CryptoPhoto is a very easy to use "Strong Authentication" 2FA solution, with additional protection aginst Phising and other threats. You don't have to ship expensive hardware gadgetry to end users either - it's a fully self-contained solution.
This is not a technical question. How do small organizations keep sensitive information that must be shared among several individuals safe, such as root passwords to production servers? Not all people that need to have access work in the same location.. new passwords can be distributed by phone, but what rules should be enforced for team members in the storing of the passwords?
UPDATE: this question is not about the proper usage of root passwords -- that was just meant as an example. Maybe a better example would be the SSL passphrase or any other password that must be shared among people performing administrative tasks. The fact is, root passwords and the like need to be generated and stored and usually more than one person needs to have access, sometimes those people work in different locations. The question is about storage protocols. Thanks.

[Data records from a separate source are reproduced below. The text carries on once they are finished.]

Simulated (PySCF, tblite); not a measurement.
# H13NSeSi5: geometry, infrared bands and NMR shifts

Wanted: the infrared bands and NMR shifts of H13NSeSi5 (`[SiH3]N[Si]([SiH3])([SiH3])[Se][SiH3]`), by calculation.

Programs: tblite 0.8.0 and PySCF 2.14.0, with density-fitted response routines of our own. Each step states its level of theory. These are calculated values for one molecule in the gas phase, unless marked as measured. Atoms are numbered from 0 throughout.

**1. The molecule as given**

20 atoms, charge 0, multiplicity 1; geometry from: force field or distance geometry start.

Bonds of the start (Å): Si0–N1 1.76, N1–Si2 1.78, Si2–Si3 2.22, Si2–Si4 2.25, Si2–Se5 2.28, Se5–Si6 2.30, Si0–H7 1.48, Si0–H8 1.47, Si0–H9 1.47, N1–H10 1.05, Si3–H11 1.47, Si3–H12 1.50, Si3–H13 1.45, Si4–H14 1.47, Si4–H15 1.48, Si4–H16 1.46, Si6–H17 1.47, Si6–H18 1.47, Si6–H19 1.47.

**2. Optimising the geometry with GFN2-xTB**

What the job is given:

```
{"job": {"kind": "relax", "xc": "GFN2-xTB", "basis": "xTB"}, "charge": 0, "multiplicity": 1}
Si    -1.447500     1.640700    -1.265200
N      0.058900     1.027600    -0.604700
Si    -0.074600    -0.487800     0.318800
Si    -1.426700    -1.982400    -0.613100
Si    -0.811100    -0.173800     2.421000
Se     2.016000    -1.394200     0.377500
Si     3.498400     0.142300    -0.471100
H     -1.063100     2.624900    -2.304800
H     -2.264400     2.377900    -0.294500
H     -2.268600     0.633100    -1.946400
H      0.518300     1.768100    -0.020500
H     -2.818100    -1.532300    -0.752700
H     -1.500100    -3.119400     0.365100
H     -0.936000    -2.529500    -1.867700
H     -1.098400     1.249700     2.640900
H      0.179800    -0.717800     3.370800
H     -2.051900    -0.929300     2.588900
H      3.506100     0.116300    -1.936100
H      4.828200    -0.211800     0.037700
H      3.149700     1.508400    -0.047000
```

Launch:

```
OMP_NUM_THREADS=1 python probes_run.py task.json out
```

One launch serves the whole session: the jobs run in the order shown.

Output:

You shouldn't be handing out (or using) root passwords to any servers, production or otherwise. You shouldn't be sharing passwords.
People should log in as themselves (authentication) with their own user ids passwords; that's one half of the picture.
When properly logged in they should be given rights (the authorization side of the picture) as appropriate. You can use things like sudo for general OS purposes, and the rights mechanisms inside databases, etc.
These are two separate issues. Don't cross the streams!
I personally recommend to people facing similar problems to use something like keepass or roboform to store passwords. These programs encrypt your passwords on a thumbdrive using a master password that the individual remembers, so that they need only remember the master password. In the event that someone looses their thumbdrive, they will have a window of time in which they can report the compromised thumbdrive, and allow you to change passwords. It will take a little bit of time, depending on the master password's strength, before the person who stole the thumb drive would be able to brute force the master password to get at all the other stored passwords.
Additionally, avoid having any account shared by more than 3 people, if at all! Instead, consider creating each individual an account with equivalent access. If a malicious employee has access to an account which they know is shared, it might be more tempting for them to do malicious things since they know you could not hold them accountable, since it could have been any of several people sharing the account.
This also means you don't have to change the password every time someone quits. Instead, you just disable/delete their account. So although you have more accounts to manage, you have less overhead when someone leaves since you don't have to notify everyone of a changed password.
Edit: Oh Roboform also has a online password sync service over SSL. So you could just have people retrieve passwords via syncing. It's kinda cool once you get used to it.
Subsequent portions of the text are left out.